A few months ago I attended a talk by a judge on the 9th Circuit Court of Appeals. She stated that about two thirds of immigration appeals before the court are resolved before the cases are briefed. Because of active efforts by the court to reduce the docket, by compelling mediation, by reviewing cases initially to see if they are properly filed, and by ruling on initial motions to dismiss, the court is working to control its docket.
Recently, I received a notice from the Board of Immigration Appeals, the administrative appellate body above the immigration courts. Regarding motions to remand – motions to send the case back to the immigration court, the Board wrote:
The Board generally does not separately adjudicate motions to remand. Due to the Board’s heavy caseload, it cannot be predicted when a decision will be rendered in this case. If a briefing schedule has been set in this matter, the filing of [a] motion to remand does not change the deadlines. The briefs must arrive at the Board by the dates set in the briefing schedule.
Hypothetically, suppose a motion to remand is filed with the Court of Appeals and at the same time, in another case, a motion to remand is filed with the Board of Immigration Appeals. Now, suppose the opposing parties notify the Court of Appeals and the Board of Immigration Appeals that they do not oppose the remand motions.

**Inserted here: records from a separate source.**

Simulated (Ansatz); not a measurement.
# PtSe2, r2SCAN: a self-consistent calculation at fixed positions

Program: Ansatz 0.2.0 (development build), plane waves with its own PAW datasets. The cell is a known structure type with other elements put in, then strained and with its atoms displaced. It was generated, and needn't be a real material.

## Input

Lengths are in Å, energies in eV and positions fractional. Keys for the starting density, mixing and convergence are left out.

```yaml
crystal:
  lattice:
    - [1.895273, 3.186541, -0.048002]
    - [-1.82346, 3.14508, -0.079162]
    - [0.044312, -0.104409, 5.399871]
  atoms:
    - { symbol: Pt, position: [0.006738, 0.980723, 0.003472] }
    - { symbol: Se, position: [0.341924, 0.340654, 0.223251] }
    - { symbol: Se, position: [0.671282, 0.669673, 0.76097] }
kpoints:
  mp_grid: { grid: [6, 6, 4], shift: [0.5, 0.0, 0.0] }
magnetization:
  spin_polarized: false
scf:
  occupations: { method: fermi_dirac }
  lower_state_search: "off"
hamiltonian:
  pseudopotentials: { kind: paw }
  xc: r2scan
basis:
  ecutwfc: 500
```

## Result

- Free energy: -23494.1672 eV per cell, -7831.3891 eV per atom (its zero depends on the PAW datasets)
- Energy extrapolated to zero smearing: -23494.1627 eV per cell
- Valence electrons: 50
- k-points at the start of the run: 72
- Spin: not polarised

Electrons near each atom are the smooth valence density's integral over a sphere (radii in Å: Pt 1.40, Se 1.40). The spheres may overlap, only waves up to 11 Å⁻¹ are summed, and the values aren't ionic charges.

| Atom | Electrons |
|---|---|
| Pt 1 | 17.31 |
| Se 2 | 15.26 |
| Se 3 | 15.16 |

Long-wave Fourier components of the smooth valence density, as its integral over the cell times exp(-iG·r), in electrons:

In the case of the Court of Appeals, desiring to reduce its docket, will review the motion and non-opposition, and because the parties agree and assuming no glaring error has been discovered when the case is reviewed, remand the case. The case then moves to the next forum and can be presumably be resolved quickly. The Court of Appeals rids itself of a case, a decision is made quicker, needless briefing that no one will read is eliminated, and the entire system becomes more efficient and cheaper to the litigants and to the taxpayers that pay the judges and pay the government’s litigators.
In the case of the BIA, despite an unopposed remand motion, the case sits on the shelf. The parties get no resolution. The BIA’s docket remains large, meaning the case will take even longer to be looked at. The BIA may even require briefing on issues that the parties have indicated do not need resolution. The BIA’s docket remains large, the case is not resolved, and the system remains bogged down.
The BIA should reconsider its policy of letting easily-resolvable cases fester on its storage shelves. Culling the easily resolved cases will speed up justice and save money. It may even make participants in the system a little less cynical about how the immigration court and BIA function. Maybe. Posted August 28, 2014.